The PCB is professionally manufactured with 4 layers. All components are SMD parts. To support own hardware development and extensions, many signals are available on jumper sockets. These connectors offer GPIO pins as well as parameter in- and outputs from the CPLD. A JTAG connector can be used to program the ARM Cortex processor.
HackRF One Circuit Description
HackRF 1 Block Diagram Frontend
HackRF One Frontend Block Diagram
Please refer to the frontend block diagram. The HackRF One board is characterised by a very high flexibility when choosing the signal path. RF switches at all critical junction points allow the selection of various components, based on user programming.

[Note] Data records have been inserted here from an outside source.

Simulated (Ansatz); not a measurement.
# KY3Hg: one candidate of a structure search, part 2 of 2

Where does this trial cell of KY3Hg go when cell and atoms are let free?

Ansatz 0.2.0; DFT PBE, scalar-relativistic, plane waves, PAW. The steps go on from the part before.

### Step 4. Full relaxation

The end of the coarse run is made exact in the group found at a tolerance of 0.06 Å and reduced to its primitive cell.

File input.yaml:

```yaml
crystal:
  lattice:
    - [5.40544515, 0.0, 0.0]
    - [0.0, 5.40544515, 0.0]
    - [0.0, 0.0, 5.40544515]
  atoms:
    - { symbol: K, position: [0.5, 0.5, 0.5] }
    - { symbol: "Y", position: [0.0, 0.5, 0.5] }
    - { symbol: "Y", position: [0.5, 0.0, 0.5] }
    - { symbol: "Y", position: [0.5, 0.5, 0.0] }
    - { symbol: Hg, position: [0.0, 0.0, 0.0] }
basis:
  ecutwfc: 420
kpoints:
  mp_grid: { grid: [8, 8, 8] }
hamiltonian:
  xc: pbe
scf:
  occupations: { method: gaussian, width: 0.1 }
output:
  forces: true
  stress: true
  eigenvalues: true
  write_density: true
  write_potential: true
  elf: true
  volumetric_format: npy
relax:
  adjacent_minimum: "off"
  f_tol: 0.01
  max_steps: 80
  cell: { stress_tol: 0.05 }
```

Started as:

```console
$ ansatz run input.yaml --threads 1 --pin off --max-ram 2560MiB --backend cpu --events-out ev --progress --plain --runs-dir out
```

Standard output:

After the antenna input two MGA-81 GaAs MMIC amplifiers follow, one serves the input, the other the output path. The amplifiers ICs can be selected in and out of the signal path by RF switches (SKY13317).
The amplifier block is followed by a low-pass and a high-pass filter, which can be used to limit the signal in either path (input/output). After the filter the signal arrives at an RF mixer RFFC 5072. This mixer can be used up to 6GHz. The signal is mixed up or down, depending on user programming and finally fed to the baseband circuitry. Mixer and filters can be bypassed by further RF switches, allowing the IF signals to be switched directly to the amplifiers or directly to the antenna.
As baseband chip a Maxim MAX2837 component is used, which covers a frequency range of 2.3 to 2.7 GHz. The chip uses monolithic filters which provide for a very linear signal and a low noise figure. The IQ data is then passed to an ADC/DAC chip Maxim MAX5864. This ADC as well as the DAC uses has 8 bit resolution. A maximum sample rate of 20MS/s is supported by these converters. The digital signals are finally passed to a Xilinx XC2C CPLD. The entire system and all interfaces are controlled by a powerful ARM Dual Core Cortex processor (NXP LPC4320). The board further supports 1MB flash memory.